An internal link building “strategy” may be a misnomer in this article’s instance. This guide helps you learn the right way to link up your internal pages and build a good internal linking structure so that you are more likely to rank up the Google search engine results. It is like teaching you how to drive a car; one could hardly say you have been taught a car-driving strategy. Internal links and SEO are still related, so it pays to get it right.
Links (both internal and external) are still a ranking factor when it comes to climbing your way up the Google search engine results. Serviceable and usable internal links are useful for the user experience (which is a ranking factor), internal links help reduce bounces away from your domain (another good ranking factor), and cleverly placed external links show Google that you care about the user and the user experience rather than hogging the user all for yourself.

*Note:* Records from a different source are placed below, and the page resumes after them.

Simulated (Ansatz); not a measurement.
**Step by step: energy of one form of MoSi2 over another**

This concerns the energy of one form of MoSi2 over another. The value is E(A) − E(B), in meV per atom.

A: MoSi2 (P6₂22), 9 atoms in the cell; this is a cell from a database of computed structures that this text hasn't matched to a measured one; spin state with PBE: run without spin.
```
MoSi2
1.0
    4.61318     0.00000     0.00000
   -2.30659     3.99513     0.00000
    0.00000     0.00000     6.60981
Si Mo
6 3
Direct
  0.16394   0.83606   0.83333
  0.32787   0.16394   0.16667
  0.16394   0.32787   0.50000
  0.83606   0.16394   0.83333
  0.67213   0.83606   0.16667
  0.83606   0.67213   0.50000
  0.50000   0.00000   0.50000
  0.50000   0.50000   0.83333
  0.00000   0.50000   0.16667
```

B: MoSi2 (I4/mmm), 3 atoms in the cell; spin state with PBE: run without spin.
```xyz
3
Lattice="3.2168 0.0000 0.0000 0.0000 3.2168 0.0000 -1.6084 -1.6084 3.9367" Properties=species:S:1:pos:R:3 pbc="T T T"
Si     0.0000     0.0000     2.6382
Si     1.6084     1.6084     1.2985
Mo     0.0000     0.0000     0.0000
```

It may all sound a little wishy-washy and vague, but the Google algorithm isn’t something you can quantify anymore. Google uses big data technology to rank websites based on internal links and SEO, (among many other things). Google is using big data technology to figure out which users are having a good time and which are not, and if your website doesn’t put your user first, then your site will struggle to rank highly. The old notion that Google uses your links to figure out what your website is all about is almost redundant. Google utilises the data it draws from user interactions with your site (among other things) to figure out what your website is about.
Side Note – Using an internal link checker to check for broken internal links is a good idea, but remember that companies such as Go Daddy have banned the use of specific internal link checker plugins, so maybe avoid internal link checker plugins and/or internal link checker software that you have to install into your website.
As contrary to common sense as it sounds, the blogger usually knows best when it comes to which internal links are the most suitable and which internal linking structure is the best. This may seem incorrect since the blogger is usually emotionally involved with his or her blog, and bloggers often have a hard time pandering to the wants/desires of their audience because they cannot see the flaws in their own work. However, a single-contributor will often remember the posts or pages that he/she worked on and will usually know which posts to link to and from.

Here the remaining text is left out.